I was the last passenger on the last 70A bus, always a good time to chat up the operator. Everyone else always gets off at Central Square; I like to skip the shopping centers and save the walk to University Park. A little cheerful conversation goes a long way to make bearable the burden of bus driving, I suspect, and these good people always have interesting stories to tell. As we began our little talk, the sudden quiet brought sweet relief, like a throbbing pressure on both pairs of ears, hers and mine, from the tiny screaming children and the fuming mothers ever present on this inbound leg of the journey at the end of the day.
The woman now breathing a sigh of relief, I wondered if she was familiar with this daily din. "Do you drive this route often?"
"No, today they put me on this route off of my normal one."
"Must have been exciting for you."
"Hah!" She turned to look at me for the first time, and I liked her black fuzzy hair.
"Is there a daycare or something upstream of my stop, and that's why it's always so full of babies in here?"
"Nah, there's a hotel that fills up the rooms, and any left over, they give rooms to mothers and their kids. I asked one of the women. It's a shelter."
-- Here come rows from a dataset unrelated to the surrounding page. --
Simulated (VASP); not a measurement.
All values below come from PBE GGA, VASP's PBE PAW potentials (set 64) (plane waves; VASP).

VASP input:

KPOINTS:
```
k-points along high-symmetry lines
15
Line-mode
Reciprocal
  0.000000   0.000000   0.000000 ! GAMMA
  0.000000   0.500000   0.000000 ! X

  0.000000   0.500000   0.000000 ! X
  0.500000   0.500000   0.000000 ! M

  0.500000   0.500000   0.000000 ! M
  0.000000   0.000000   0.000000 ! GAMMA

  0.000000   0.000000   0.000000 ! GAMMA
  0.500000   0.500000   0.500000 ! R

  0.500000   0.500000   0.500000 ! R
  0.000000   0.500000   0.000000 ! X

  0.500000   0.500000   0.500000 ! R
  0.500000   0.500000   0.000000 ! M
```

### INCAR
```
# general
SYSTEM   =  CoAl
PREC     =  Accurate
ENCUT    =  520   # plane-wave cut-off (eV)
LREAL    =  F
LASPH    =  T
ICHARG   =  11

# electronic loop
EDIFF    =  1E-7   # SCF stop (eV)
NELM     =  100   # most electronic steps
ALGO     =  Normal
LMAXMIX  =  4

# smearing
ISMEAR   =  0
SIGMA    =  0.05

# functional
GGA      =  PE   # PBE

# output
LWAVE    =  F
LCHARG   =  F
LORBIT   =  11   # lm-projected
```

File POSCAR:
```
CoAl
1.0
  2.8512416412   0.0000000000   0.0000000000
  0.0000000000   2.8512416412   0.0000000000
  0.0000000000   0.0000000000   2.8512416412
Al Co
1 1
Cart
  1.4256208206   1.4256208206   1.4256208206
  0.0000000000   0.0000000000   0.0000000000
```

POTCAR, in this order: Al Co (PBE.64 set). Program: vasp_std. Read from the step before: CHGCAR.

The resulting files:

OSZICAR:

I expressed my surprise along with my pleasure at seeing these young women well-supplied with baby carriages and bottles and diminutive articles of clothing, despite their impossibly difficult situation, one much worse than I had suspected by their provisions.
"What a life."
"Get through school, get married, have a kid, that's what I told my daughter."
"In that order," I half-smiled.
"And she did! These ones, though... You got to have a baby to get into that hotel. A baby is your ticket."
While the bus swerved around a corner I paused, dangling at an angle as if the reflective support pole stayed my slide down a slope. I noted the dark pink sky behind the twirling kaleidoscopic city foreground. It was pretty late, 8:45, probably.
"It's like the time of the Virgin Mary in here, needing a baby to get into a hotel," I offered.
Her sudden eye contact along with her assent let me know she had been thinking something similar, perhaps wondering if I would understand or appreciate such a comparison. "It's ridiculous." She shook her head, wide and slow.
We exchanged good-night wishes, the bus bucking to a halt, and I hopped off. Maybe soon I'll get to know her name, to replace the "Operator Number" announced periodically on the LED matrix over her cockpit.
A hotel sounded like a fickle shelter to me, with capacity ebbing and flowing not unlike that situation Joseph and Mary reportedly faced. I'll defend these women when they show their embarrassment or shame over their noisy little ones, I thought. The only embarrassment they need feel is for their fellow passengers, who never say anything but ever imply their petty discomfort.
On the other hand, I hold no scorn for the previous substitute driver, at the commencement of the third hour of her one and only 70A experience unabashedly pulling her vehicle to a curb, shutting herself outside the hell pits for a moment of peace and a heavy pull at a smoke. The thought of laughing out the window with those young mothers over her puffing and pacing cheered me, anyone passing perhaps wondering what pulled at the corners of my lips. But soon the same image set me to brooding on today's event: the Fire Hazard man.
Not much of an event, really, but a little flare of anger lends it a place in my memory. Some dolt had approached the front of the bus at his stop, but, seeing the door veritably bricked in by a cluster of baby carriages, blustered a moment and turned around, mumbling as he passed.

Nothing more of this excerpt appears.